There is a narrow range of seismic waves—those that occur at low frequencies of around 1 hertz—that could give scientists the clearest picture of underground structures spanning wide distances. But these waves are often drowned out by Earth's noisy seismic hum, and are therefore difficult to pick up with current detectors. Specifically generating low-frequency waves would require pumping in enormous amounts of energy. For these reasons, low-frequency seismic waves have largely gone missing in human-generated seismic data.
Now, MIT researchers have come up with a machine learning workaround to fill in this gap.
In a paper appearing in the journal Geophysics, they describe a method in which they trained a neural network on hundreds of different simulated earthquakes. When the researchers presented the trained network with only the high-frequency seismic waves produced from a new simulated earthquake, the neural network was able to imitate the physics of wave propagation and accurately estimate the quake's missing low-frequency waves.
The new method could allow researchers to artificially synthesize the low-frequency waves that are hidden in seismic data, which can then be used to more accurately map the Earth's internal structures.
"The ultimate dream is to be able to map the whole subsurface, and be able to say, for instance, 'this is exactly what it looks like underneath Iceland, so now you know where to explore for geothermal sources,'" says co-author Laurent Demanet, professor of applied mathematics at MIT. "Now we've shown that deep learning offers a solution to be able to fill in these missing frequencies."

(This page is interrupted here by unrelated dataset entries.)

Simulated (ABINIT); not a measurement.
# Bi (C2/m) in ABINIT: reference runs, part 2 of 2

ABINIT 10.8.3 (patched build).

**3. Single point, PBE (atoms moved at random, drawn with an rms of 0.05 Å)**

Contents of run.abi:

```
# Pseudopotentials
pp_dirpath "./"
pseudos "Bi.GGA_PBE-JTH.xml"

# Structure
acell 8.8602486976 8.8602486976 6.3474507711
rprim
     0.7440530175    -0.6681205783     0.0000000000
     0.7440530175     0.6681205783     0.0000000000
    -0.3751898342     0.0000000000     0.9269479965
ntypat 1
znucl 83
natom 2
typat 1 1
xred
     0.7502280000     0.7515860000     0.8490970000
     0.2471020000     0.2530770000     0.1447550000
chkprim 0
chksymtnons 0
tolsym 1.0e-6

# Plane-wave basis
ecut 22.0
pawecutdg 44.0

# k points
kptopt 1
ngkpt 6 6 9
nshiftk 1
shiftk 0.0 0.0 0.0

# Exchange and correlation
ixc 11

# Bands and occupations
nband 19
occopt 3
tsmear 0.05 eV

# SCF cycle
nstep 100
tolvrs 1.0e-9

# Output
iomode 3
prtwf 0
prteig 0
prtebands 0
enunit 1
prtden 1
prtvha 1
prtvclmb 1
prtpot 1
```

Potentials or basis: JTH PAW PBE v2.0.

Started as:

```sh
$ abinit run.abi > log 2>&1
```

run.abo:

Demanet's co-author is lead author Hongyu Sun, a graduate student in MIT's Department of Earth, Atmospheric and Planetary Sciences.
Speaking another frequency
A neural network is a set of algorithms modeled loosely after the neural workings of the human brain. The algorithms are designed to recognize patterns in data that are fed into the network, and to cluster these data into categories, or labels. A common example of a neural network involves visual processing; the model is trained to classify an image as either a cat or a dog, based on the patterns it recognizes between thousands of images that are specifically labeled as cats, dogs, and other objects.
Sun and Demanet adapted a neural network for signal processing, specifically, to recognize patterns in seismic data. They reasoned that if a neural network was fed enough examples of earthquakes, and the ways in which the resulting high- and low-frequency seismic waves travel through a particular composition of the Earth, the network should be able to, as they write in their paper, "mine the hidden correlations among different frequency components" and extrapolate any missing frequencies if the network were only given an earthquake's partial seismic profile.
The researchers looked to train a convolutional neural network, or CNN, a class of deep neural networks that is often used to analyze visual information. A CNN very generally consists of an input and output layer, and multiple hidden layers between, that process inputs to identify correlations between them.
Among their many applications, CNNs have been used as a means of generating visual or auditory "deepfakes"—content that has been extrapolated or manipulated through deep-learning and neural networks, to make it seem, for example, as if a woman were talking with a man's voice.
"If a network has seen enough examples of how to take a male voice and transform it into a female voice or vice versa, you can create a sophisticated box to do that," Demanet says. "Whereas here we make the Earth speak another frequency—one that didn't originally go through it."
Tracking waves
The researchers trained their neural network with inputs that they generated using the Marmousi model, a complex two-dimensional geophysical model that simulates the way seismic waves travel through geological structures of varying density and composition.
In their study, the team used the model to simulate nine "virtual Earths," each with a different subsurface composition. For each Earth model, they simulated 30 different earthquakes, all with the same strength, but different starting locations. In total, the researchers generated hundreds of different seismic scenarios. They fed the information from almost all of these simulations into their neural network and let the network find correlations between seismic signals.
After the training session, the team introduced to the neural network a new earthquake that they simulated in the Earth model but did not include in the original training data. They only included the high-frequency part of the earthquake's seismic activity, in hopes that the neural network learned enough from the training data to be able to infer the missing low-frequency signals from the new input.
They found that the neural network produced the same low-frequency values that the Marmousi model originally simulated.
"The results are fairly good," Demanet says. "It's impressive to see how far the network can extrapolate to the missing frequencies."
As with all neural networks, the method has its limitations. Specifically, the neural network is only as good as the data that are fed into it. If a new input is wildly different from the bulk of a network's training data, there's no guarantee that the output will be accurate. To contend with this limitation, the researchers say they plan to introduce a wider variety of data to the neural network, such as earthquakes of different strengths, as well as subsurfaces of more varied composition.
As they improve the neural network's predictions, the team hopes to be able to use the method to extrapolate low-frequency signals from actual seismic data, which can then be plugged into seismic models to more accurately map the geological structures below the Earth's surface. The low frequencies, in particular, are a key ingredient for solving the big puzzle of finding the correct physical model.
"Using this neural network will help us find the missing frequencies to ultimately improve the subsurface image and find the composition of the Earth," Demanet says.